Fortunately, these experts are all people, and people offer us cues. The rhythm of speech, nervous tics, posture—all of these and more can signal confidence or insecurity, and we’re pretty good at reading these clues. But what if we cannot see these experts that help shape our decisions? More and more of our communication takes place on-line these days. We make our judgments and choices based on information that comes without smiles or shrugs or distant gazes. How do we identify self-assured experts in the digital age?
Psychological scientist Daniel Oppenheimer and his colleagues at UCLA believe that the way we use numbers could signal confidence, in the absence of face-to-face contact. Specifically, the UCLA scientists suggest that when people use precise numbers rather than rounded numbers—3012 rather than 3000—this is taken as a sign of confidence in the source, making the information and the expert source more trustworthy. They tested this idea in a couple experiments.
In one, volunteers were asked to judge the answers that others had (ostensibly) given to questions about geography. Sometimes, the answers were rounded to the 100th place—20.85 miles—sometimes to the closest whole number—21 miles. Volunteers estimated the confidence level of the people who had provided these answers, from complete confidence to complete lack of confidence. They found that the geography “experts” were judged to be more confident if their answers had more digits. In other words, precision was seen as an indicator of self-assurance.
The second study examined the implications of this finding. How do we weigh advice from others, and which experts do we trust, using this numerical clue. Volunteers played a game similar to TV’s “The Price Is Right,” in which they used suggestions from the audience to help them. Some of the audience suggestions were rounded to zero ($60), some not ($63). The volunteers’ choices indicated who they trusted to guide them in their decisions. And as reported in a forthcoming article in the journal Psychological Science, they clearly preferred the more precise advisors.
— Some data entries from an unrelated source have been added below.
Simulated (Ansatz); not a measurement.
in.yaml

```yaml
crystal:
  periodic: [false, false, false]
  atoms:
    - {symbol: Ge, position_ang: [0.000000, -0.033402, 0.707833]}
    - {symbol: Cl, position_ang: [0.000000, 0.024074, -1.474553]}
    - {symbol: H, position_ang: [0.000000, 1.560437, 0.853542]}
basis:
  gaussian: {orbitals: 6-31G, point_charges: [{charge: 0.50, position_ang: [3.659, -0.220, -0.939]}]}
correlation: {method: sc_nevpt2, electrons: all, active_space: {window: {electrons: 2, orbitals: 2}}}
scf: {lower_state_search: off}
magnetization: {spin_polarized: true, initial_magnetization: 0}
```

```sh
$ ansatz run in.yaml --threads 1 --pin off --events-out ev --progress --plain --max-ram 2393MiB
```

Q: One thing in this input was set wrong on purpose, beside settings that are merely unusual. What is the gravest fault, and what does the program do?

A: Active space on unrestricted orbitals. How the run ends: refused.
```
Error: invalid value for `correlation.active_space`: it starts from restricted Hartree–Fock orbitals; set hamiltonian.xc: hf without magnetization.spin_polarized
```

So it appears that we infer others’ confidence based on their precision, and prefer their advice, incorporating their precise expertise into our own judgments. This may have real-world implications, determining in part which politician’s budget analysis to support, which financial analyst’s profit forecast to heed, which doctor’s view of drug risks to trust.
And of course, this all has to do with perceptions of confidence—not true expertise. Savvy charlatans may intuit this cognitive bias, and use false precision to create an air of confidence—and the illusion of expertise. As Oppenheimer notes, sports pundits are notorious for their excessive precision in reporting information that ranges from meaningless to misleading.